According to Barclays bank, the flood of investment in commodities reversed only slightly this year (see chart). If gold, which behaves more like a currency, is left out of the picture, the sum of commodity-related assets under management has hovered at a little under $220 billion since 2011.

Falling commodity prices, thanks both to increased supply and to slower economic growth in emerging markets, have called into question the long-term return that the burgeoning asset class was presumed to offer. But that is not the only reason that investors have gone lukewarm on commodities. The role of raw materials as a hedge against rising prices remains untested and unimportant while inflation stays stubbornly low.

The supposed power of commodities to diversify portfolios has also failed to match the billing. In the decades leading up to the financial crisis there had been no consistent correlation between returns from commodities and other investments. But the crisis hit all types of asset. Commodity indices and the S&P 500 moved more or less in sync. Commodities, in other words, were no hedge against economic cataclysm. It is little comfort that the link seems since to have been broken again, as equities have prospered while commodities have not. Indeed, historically, commodities have yielded little return except during the oil crises of the 1970s and the heady years before prices peaked in 2008.

These disappointments have provoked retreats from some prominent advocates of commodities. A few big commodity-focused hedge funds have closed and several investment banks are getting out of the commodities business. CalPERS, a giant pension fund for state employees in California, which helped to cement commodities’ status as a mainstream asset class with a big investment in 2007, cut its exposure late last year from 1.4% of its total assets to a niggardly 0.5%. But it says this reversal may only be temporary, and other investors continue to pile in.

Indeed, some boosters argue that commodities’ time will come again. Nick Brooks of ETF Securities, a commodities-investment firm, senses tentative interest and reckons a small recent inflow of investors’ cash might herald better times.

Kevin Norrish of Barclays also sees reason for optimism. Both reckon that investors in commodities are becoming cannier. Although most still bet on simple price rises, the more sophisticated are exploring subtler strategies to eke out returns, tied to relative movements in price between different commodities, for example. As a fairly new and little-studied asset class, more research might boost returns.

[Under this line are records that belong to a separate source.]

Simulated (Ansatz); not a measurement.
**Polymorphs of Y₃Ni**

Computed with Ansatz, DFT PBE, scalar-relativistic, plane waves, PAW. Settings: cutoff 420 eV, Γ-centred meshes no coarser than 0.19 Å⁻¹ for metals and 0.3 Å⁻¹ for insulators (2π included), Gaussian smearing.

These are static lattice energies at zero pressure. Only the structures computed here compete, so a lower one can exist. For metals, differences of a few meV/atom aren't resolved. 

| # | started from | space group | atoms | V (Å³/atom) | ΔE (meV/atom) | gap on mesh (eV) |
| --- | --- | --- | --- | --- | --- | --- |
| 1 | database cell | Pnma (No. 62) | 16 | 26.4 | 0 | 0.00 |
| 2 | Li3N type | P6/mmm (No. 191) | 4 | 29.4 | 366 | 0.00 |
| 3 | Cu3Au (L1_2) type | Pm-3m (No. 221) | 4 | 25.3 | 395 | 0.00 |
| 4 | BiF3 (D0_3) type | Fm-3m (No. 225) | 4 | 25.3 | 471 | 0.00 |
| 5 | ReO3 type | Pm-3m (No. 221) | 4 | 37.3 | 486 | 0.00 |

Of course, across-the-board price rises would provide the biggest boost. Mr Norrish says that commodities tend to perform better in the later stages of an economic recovery. That still looks some way off. Worse, China is unlikely ever to return to the tearing growth that sent commodity prices skyward a decade ago. But miners are cutting investment and oil production growth is sluggish. So there is a chance that prices will rise again and commodities will swing back into fashion.